Part one of a look at the rise of an icon, from his beginnings in Minnesota to his heights in Greenwich Village

March 2, 1972
Bob Dylan
Bob Dylan on Issue No. 104

Following is the first of two lengthy excerpts from Anthony Scaduto's authoritative biography of Bob Dylan, to be published by Grosset & Dunlap on February 29th. Together, the two Rolling Stone segments add up to a total of approximately 35,000 words, which is substantially less than a third of the book's length. Thus, the book in its entirety is recommended to serious followers of the Dylan legend — and who among us these days isn't that?

Anthony Scaduto is a former police and court reporter accustomed to ferreting out hard facts and making them stick. This he has done in tracing Dylan's development as both man and artist. The end product is a richly-detailed and penetrating portrait of Dylan — and what Dylan mirrors of our times.

— Grover Lewis.

Dylan used to tell us that he came out doing it — out of the womb, singing and playing and writing," folk-singer S. David Cohen, formerly known as Dave Blue, likes to recall. That's an exaggeration, certainly, but possibly not by that much; at least, Bob Dylan said it so often, with so many variations, that he must have come half way to believing it. A man who is cloaking himself in myth must believe in his own magic to make it all work. "After a while," a close friend from the early days recalls, "he didn't seem to know any more what was truth and what was his own creation."

During one of our talks, Dylan conceded that I was "right on target" in discussing the inner Self that he could not repress, that brought him so much pain he had to make himself invisible, and provided him with the strength to reach for higher levels of consciousness.
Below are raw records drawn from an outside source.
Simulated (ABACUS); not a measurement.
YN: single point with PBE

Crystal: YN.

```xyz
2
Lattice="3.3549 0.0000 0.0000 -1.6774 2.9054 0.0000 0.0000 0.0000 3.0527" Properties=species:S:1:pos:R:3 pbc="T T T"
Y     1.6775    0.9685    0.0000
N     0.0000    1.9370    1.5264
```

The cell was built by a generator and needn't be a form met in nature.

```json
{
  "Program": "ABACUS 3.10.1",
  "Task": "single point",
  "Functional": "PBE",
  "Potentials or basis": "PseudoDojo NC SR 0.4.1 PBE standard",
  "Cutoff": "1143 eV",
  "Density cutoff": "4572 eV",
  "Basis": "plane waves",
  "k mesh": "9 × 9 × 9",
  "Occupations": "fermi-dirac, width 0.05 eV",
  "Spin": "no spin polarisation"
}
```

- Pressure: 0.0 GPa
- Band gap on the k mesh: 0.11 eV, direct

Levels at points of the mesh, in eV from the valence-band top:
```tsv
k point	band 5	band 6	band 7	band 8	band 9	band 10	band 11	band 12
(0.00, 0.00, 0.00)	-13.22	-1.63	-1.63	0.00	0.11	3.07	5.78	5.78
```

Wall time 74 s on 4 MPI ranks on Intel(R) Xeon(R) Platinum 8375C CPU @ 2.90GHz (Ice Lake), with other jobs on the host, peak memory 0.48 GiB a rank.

Eric von Schmidt, folksinger, songwriter, illustrator, writer of children's books, was close to Dylan in his early professional years. He recalls: "Dylan's mind seemed to make strange jumps, like electricity. His mind was the most exciting . . . like a calypso mind, making instantaneous sorts of connections, relating seemingly unrelated things and putting them together into something marvelous. He doesn't go from A to B to C and so on — he can jump from A to G while other people are plodding on. He doesn't need to plod. He is able to make connections, not out of something he studies, but viscerally."

Von Schmidt recalls: "Dylan was continually inventing himself," as a circus hand, carnival boy, road bum, musician, and many other roles in what have come to be called the Dylan myths. One of those myths was that he had started running away when he was ten, got picked up by the police and sent home, and ran away again. But he never actually ran away as a child; he ran from, and within, himself, because of what his parents wanted him to be, what the educators wanted him to be, what Hibbing, Minnesota, wanted him to be.

He was going to be Bob Dylan (whoever Bob Dylan might be), not Robert Allen Zimmerman. As he matured, he built a new identity every step of the way in order to escape identity; he would pursue privacy as some pursue notoriety.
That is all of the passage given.